I cannot and would never speak for Mary Frances Kennedy Fisher but I think she might well be horrified by the idea that she invented the food memoir, or invented anything, for that matter, or that she is High Priestess presiding over the high wave wall of the food revolution presently washing over our world. To these accolades, I can see her shrug her pretty shoulder and say, "Ho Hum."

She, herself, might point out to us that as far back in history as the late fifth and early fourth centuries, Xenophon's Memorabilia of his teacher, Socrates, makes many mentions of that great and noble soul engaged in rapturous, gustatory communion with his followers. And to draw a more modern illustration, Elizabeth Robins Pennell first looked to combine reminiscence with recipes in two books: The Feasts of Autolycus (subtitled The Delights of Delicate Eating) and My Cookery Books.

Let us say, then, that M.F.K. Fisher popularized the food memoir. She would be okay with me saying that, I hope.

Certainly, her intent was to write the best sentences her mind and spirit could create and she succeeded in that, for sure, don't you agree? And how could any writer coming after her not aspire to such a lofty goal and many since, have and do, emulating her in manner and method. Forgive me if I cannot be objective about my dear, dear friend but her reach, I feel, is galactic and her ideal can be seen in works as diverse as those by Peter Mayle and Calvin Trillin, Gabrielle Hamilton and Adam Gopnik, Laurie Colwin, Ruth Reichl and Ntozake Shange. Hundreds of others too numerous to mention here...
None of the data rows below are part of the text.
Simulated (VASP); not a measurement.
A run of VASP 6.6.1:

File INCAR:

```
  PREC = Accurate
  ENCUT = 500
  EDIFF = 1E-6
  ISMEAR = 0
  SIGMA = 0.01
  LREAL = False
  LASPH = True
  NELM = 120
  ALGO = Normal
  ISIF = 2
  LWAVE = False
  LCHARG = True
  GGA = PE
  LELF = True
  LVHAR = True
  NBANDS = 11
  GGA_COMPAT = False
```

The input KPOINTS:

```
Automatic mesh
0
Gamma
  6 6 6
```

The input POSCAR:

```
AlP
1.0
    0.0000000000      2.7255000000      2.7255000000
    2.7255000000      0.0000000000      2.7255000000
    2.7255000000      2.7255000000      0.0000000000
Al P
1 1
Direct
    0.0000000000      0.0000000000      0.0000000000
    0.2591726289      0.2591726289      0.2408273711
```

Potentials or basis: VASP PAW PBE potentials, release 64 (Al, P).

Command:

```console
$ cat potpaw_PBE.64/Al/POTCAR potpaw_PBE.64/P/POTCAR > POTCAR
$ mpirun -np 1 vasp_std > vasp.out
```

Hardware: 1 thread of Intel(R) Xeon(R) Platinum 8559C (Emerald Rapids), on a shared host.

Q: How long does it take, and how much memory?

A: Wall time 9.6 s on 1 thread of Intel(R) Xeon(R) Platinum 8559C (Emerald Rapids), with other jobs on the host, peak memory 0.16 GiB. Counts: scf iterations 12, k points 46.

Thanks to Mary Frances, it no longer seemed unnatural to dine out alone, or to travel the world by steam tramper accompanied by no one but your Own Good Self. Robed in the mythical magic of words -- some passages wonderful beyond any description I can give of them -- she opened our American minds and taste buds to meals that consisted of more than a lonely hamburger and a baked potato on a plate, some canned corn, carrots, peas, beets, the occasional Sunday roast. She made eating voluptuous. She was voluptuous.

From an early age, a rebellion against insipid salad dressings, breakfast farina and other flavor-challenged staples of the American table set her on a path of Discovery, of Self-Discovery. "If you don't get on the bike", she wrote in one of her many letters to me, "you won't fail but you won't have the wild ride either."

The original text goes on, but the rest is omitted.